I'm going to grade "World's End" barely acceptable; I like the menace in the story, the future brainiac and the vacuum suit, and can forgive the problems with the time travel; my real gripe is with the resolution (or, perhaps I should say, lack thereof.)

"World's End" would not be reprinted until our 21st century, when the good people at both Haffner Press and Centipede Press put out huge Henry Kuttner collections within a year of each other.

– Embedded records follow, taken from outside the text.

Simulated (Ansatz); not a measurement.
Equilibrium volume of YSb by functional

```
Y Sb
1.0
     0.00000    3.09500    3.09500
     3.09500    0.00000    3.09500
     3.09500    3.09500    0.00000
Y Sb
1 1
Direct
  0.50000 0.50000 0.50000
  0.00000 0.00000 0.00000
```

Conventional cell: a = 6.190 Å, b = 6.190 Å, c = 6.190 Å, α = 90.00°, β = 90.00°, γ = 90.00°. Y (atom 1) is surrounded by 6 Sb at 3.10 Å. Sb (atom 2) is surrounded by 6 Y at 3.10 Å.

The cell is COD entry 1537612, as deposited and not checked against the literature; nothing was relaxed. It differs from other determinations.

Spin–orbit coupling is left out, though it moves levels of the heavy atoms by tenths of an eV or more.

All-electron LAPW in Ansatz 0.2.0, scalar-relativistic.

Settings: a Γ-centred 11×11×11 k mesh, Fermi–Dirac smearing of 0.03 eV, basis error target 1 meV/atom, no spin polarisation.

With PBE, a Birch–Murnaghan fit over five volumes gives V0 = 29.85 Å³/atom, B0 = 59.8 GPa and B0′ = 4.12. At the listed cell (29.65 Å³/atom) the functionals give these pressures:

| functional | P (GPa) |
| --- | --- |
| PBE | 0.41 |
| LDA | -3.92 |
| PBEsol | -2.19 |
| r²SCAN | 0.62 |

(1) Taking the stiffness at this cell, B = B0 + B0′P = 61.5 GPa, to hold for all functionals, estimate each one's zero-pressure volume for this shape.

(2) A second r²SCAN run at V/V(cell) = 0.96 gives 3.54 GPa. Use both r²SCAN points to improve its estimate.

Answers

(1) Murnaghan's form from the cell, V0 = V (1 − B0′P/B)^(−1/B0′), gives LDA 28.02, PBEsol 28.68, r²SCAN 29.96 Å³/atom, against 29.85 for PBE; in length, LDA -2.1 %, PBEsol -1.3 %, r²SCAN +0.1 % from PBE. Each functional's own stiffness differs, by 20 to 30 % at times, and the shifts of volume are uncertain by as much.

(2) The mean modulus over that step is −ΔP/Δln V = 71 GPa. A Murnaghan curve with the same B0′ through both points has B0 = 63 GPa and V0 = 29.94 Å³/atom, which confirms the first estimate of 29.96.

"The Goddess Awakes" by Clifford Ball  

"The Goddess Awakes" is a sort of long (26 pages here in WT) and pedestrian Conan-style story.  Two thieves who have taken up careers as mercenary soldiers flee the battlefield upon which the army of which they were members has been routed and climb a mountain only to be captured by the women soldiers of a remote kingdom whose citizens are all women.  These women have a queen but she is dominated by a centuries-old wizard and his giant black panther; this creep has decreed, for generations, that the nation's men toil out of view, slaves whose minds are dulled to insensibility by drugs.  Our heroes get thrown unarmed into the arena with the panther, but the queen and one of the soldiers have fallen in love with them and toss them the weapons they need to defeat the Brobdingnagian feline.  Then the queen kills the wizard, the kingdom's men are freed and our heroes are acclaimed the new leaders of the country.    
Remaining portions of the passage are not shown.